Support for NIST 800-53?

#f5friday There’s an iApp for that!

NIST publication 800-53 is a standard defined to help government agencies (and increasingly enterprises) rein in sprawling security requirements while maintaining a solid grip on the lockdown lever. It defines the concept of a “security control” that ranges from physical security to AAA, and then subdivides controls into “common” – those used frequently across an organization, “custom” – those defined explicitly for use by a single application or device, and “hybrid” – those that start with a common control and then customize it for the needs of a specific application or device. The standard lists literally hundreds of controls, their purpose, and when they’re needed. When these controls are “common”, they can be reused by multiple applications or devices.

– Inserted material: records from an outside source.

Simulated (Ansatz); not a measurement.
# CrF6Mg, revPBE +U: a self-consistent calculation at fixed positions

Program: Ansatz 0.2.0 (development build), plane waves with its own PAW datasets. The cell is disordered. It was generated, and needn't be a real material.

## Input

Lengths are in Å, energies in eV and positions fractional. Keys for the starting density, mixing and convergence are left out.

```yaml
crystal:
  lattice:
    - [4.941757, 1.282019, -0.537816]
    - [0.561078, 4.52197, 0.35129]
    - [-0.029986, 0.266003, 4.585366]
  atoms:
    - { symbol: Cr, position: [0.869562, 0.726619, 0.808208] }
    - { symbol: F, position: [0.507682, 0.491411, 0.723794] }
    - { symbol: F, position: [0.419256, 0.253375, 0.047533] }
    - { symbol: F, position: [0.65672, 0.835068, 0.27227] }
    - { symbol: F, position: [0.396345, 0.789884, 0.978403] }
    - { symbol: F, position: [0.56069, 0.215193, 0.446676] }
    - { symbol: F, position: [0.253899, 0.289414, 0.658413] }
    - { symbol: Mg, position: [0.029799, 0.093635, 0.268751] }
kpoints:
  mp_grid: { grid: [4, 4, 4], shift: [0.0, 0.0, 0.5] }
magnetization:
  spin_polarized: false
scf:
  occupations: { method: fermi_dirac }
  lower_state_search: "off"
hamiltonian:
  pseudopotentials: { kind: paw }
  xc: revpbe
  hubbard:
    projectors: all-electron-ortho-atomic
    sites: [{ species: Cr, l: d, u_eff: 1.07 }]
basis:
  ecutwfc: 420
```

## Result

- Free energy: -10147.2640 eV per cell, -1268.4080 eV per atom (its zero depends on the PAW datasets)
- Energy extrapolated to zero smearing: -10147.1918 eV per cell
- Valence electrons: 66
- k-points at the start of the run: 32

For government entities and their contractors, this standard is not optional, but there is a lot of good in here for everyone else also. Of course external access to applications should be considered, allowed or not, and if allowed, locked down to only those who absolutely need it. That is the type of thing you’ll find in the common controls, and any enterprise could benefit from studying and understanding the standard.

For applications, using this standard and the ones it is based off of, IT can develop a security checklist. The thing is that for hardware devices, support is very difficult from the outside. It is far better if the device – particularly networking devices that run outside of the application context – implement the information security portions internally.

And F5 BIG-IP does. With an iApp. No doubt you’ve heard us talk about how great we think iApps are, well now we have a solid example to point out, where we use it to configure the objects that allow access to our own device. Since iApps are excellent at manipulating data heading for an application, the fact that BIG-IP UI is a web application should make it easy to understand how we quickly built support for 800-53 through development of an iApp that configures all of the right objects/settings for you, if you but answer a few questions.

800-53 is a big standard, and iApps were written with the intent that they configure objects that BIG-IP manipulates more than the BIG-IP configuration objects themselves, so there are a couple of caveats in the free downloadable iApp – check the help section after you install and before you configure the iApp. But even if the caveats affect you, they are not show-stoppers that invalidate compliance with the standard, so the iApp is still useful for you.

One of my co-workers was kind enough to give me a couple of enhanced screenshots to share with you, if you already know you need to support this standard in your organization, these will show you the type of support we’ve built. If you’re not sure whether you’ll be supporting 800-53, they’re still pretty information-packed and you’ll get why I say this stuff is useful for any organization.

The thing is that this iApp is not designed as a “Yes, now you can check that box” solution, it aims to actually give you control over who has access to the BIG-IP system and how they have access, from where, while utilizing the language and format of the standard. All of these things can be done without the iApp, but this tool makes it far easier to implement and maintain compliance because under the covers it changes several necessary settings for you, and you do not have to search down each individual object and configure it by hand.

The iApp is free. iApp support is built into BIG-IP. If you need to comply with the standard for regulatory reasons, or have decided as an organization to comply, download it and install. Then  run the iApp and off you go to configuration land.

Note that this iApp makes changes to the configuration of your BIG-IP. It should be used by knowledgeable staff that are aware of how their choices will impact the existing BIG-IP configuration.